CHUCK LIDDY - cliddy@newsobserver.com
Duke coach Mike Krzyzewski (right) speaks with mentor and former NCAA D1 record holder Bobby Knight.
NEW YORK -- When Mike Krzyzewski won the first game of his coaching career, the player who would deliver him his 903rd was still almost 16 years away from being born.
Andre Dawkins was born on Sept. 19, 1991, years after Army beat Lehigh on Nov. 28, 1975, to inaugurate a coaching career that still rolls on 36 years later and when, on a Tuesday night at Madison Square Garden, Dawkins scored 26 points to help Duke to a 74-69 win over Michigan State that meant nothing and everything.

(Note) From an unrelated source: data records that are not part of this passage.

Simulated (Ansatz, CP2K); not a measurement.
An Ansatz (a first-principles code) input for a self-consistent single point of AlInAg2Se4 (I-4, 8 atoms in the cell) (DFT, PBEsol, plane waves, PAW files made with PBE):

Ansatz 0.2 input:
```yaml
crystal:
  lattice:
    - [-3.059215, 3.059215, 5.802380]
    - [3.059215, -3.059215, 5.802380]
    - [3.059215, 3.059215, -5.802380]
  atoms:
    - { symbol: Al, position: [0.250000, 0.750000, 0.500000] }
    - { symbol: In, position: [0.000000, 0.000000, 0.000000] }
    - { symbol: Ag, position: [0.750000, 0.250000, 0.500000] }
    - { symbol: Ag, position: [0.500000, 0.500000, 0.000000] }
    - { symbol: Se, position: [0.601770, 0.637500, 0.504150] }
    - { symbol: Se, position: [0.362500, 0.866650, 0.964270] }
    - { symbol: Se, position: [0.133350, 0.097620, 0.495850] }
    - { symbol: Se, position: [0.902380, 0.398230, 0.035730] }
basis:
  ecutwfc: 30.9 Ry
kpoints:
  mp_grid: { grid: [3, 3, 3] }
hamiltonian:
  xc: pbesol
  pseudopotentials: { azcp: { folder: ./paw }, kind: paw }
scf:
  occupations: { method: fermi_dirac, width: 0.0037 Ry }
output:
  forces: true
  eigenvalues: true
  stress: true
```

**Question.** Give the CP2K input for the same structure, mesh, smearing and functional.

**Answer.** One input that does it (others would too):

It moved Duke to 3-0 on the season, gave the Blue Devils a second quality win over an NCAA tournament-caliber team, and secured Krzyzewski's place in basketball history, not that he wasn't there already, in front of his own coach at Army, the man who until Tuesday night held the record with 902 wins, Bobby Knight.
When it was over, Krzyzewski shook hands with Michigan State coach Tom Izzo, then headed straight across the court to Knight, who was working as an analyst for ESPN.
Krzyzewski and Knight shared a prolonged embrace as his players donned '903' hats.
After a presentation at midcourt with NCAA president Mark Emmert, it was on to his wife, Mickie, sitting behind the Duke bench, and then a huddle with his team before he was ushered off the court, with more celebration to come later in the night.
But this 903rd win is just another win for a coach who has won hundreds.
It doesn't secure a 12th trip to the Final Four. It doesn't win a fifth national title.
It doesn't win another Olympic gold medal.
"I don't know yet," Krzyzewski said. "I just play every game, coach every game the same. They just start adding up. I think it'll mean a lot when it's all over. I don't know when that will be."
It doesn't set the bar, because Krzyzewski is nowhere near finished.
It's a nice nonconference win on a November night that gets the record out of the way so Krzyzewski can move on to the real business at hand: getting a very young Duke team ready for ACC play, ready to win games like this in March and April when they matter for reasons nothing to do with the coach and how long he's been around.
And oh, he's been around long enough to watch his players become pros, become broadcasters, become coaches. Many of them were at Madison Square Garden on Tuesday, and not just sitting beside him on the Duke bench - Grant Hill, Shane Battier, Bobby Hurley, Mike Dunleavy and Jay Bilas, just to name a few - along with a few of his Olympic players who didn't go to Duke.
At this point in his career, with the record and the national titles and the Final Fours and the gold medal, it's fair to ask, what's next? The answer, as always, is another game, another win, another step forward toward the goals that really matter - ACC championships, Final Fours and national titles.
"He's just a winner," said Hurley, the point guard on Krzyzewski's first national title team. "That's kind of what drives him every day, to be successful.
"He's got new teams, new players constantly coming in the program that he wants to coach, he wants to help get them to the next level, and to continue the tradition of the program. That's what drives him."
He won't be happy with the way the Blue Devils played late, as a 20-point lead dwindled down to five. It'll be a learning moment for Krzyzewski, once the 903 hats his players wore Tuesday have been cleared out of the locker room.
"It's just time, time to move on," Krzyzewski said.
The record will continue to grow, but in the background now, as Krzyzewski goes back to work - after more than three decades and 903 wins.